Ian Richardson was born on April 7, 1934 in Edinburgh, Scotland. Richardson studied at the College of Dramatic Art in Glasgow. He began to make a name for himself while playing Hamlet at the Birmingham Repertory Theatre in 1960.
Richardson joined the Royal Shakespeare Company. He spent several years as a leading artist. He appeared in various roles honing his skills over time. During that time, he created the role of Jean Paul Marat in Marat/Sade, which he would reprise for the 1966 film version. He began to have more success on stage in several cities including Ontario, Stratford and New York.
Roles were coming Richardson’s way with a steady regularity. His Shakespearean roots served him well. He appeared as Oberon in Peter Hall’s production of A Midsummer Night’s Dream. He played Don John in the BBC’s Much Ado About Nothing in 1978.
The early part of the 1980s saw Richardson playing various roles in British television movies and series. One of the most successful roles was playing Sherlock Holmes in The Hound of the Baskervilles and The Sign of Four. Both appearances were in 1983. Richarson played a bureaucrat in Terry Gilliam’s Brazil in 1985. This role began to get him noticed around the world.
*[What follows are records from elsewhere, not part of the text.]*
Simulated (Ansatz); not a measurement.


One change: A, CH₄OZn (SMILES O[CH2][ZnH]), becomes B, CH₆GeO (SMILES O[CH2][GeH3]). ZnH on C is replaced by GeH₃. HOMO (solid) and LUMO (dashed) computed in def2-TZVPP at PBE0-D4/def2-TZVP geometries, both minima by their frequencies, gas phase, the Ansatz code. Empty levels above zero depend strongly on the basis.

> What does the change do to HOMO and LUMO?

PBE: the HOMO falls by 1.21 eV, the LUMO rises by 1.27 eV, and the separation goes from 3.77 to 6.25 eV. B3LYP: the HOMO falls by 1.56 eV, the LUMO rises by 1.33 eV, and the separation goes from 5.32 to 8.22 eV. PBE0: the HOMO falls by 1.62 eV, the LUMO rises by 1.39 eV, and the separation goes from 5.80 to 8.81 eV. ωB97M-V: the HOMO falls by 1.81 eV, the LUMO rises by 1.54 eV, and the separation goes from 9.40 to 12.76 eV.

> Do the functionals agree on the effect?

After “Brazil”, Richardson began to get regular film work, in such British films as Cry Freedom and The Fourth Protocol. He began to shift towards Hollywood. He made an appearance as Polonius in 1990, in Tom Stoppard’s Rosencrantz and Guildenstern Are Dead.
During the 1990s, the aging actor began to have trouble getting good roles. He began to accept a variety of supporting roles in bigger budget movies and television. He was still a mainstay in British television. Unfortunately, during the 1990s, Richardson had several flops, including “The Year of the Comet” and Robert Townsend’s widely detested B.A.P.S.
In 1998, Richardson made a small comeback with the role of Mr. Book in Alex Proyas’ “Dark City”. He played the part of Mr. Torte in “102 Dalmations” in the year 2000 and Sir Charles Warren in “From Hell” in 2001.
Ironically, the role most people would remember Richardson playing is not in television, the movies or on stage, but in a television commercial. He is remembered for playing the man in the limosine who asks the question, “Pardon Me, Do You Have Any Grey Poupon”?
On February 9, 2007 Richardson died of unknown causes at the age of 72.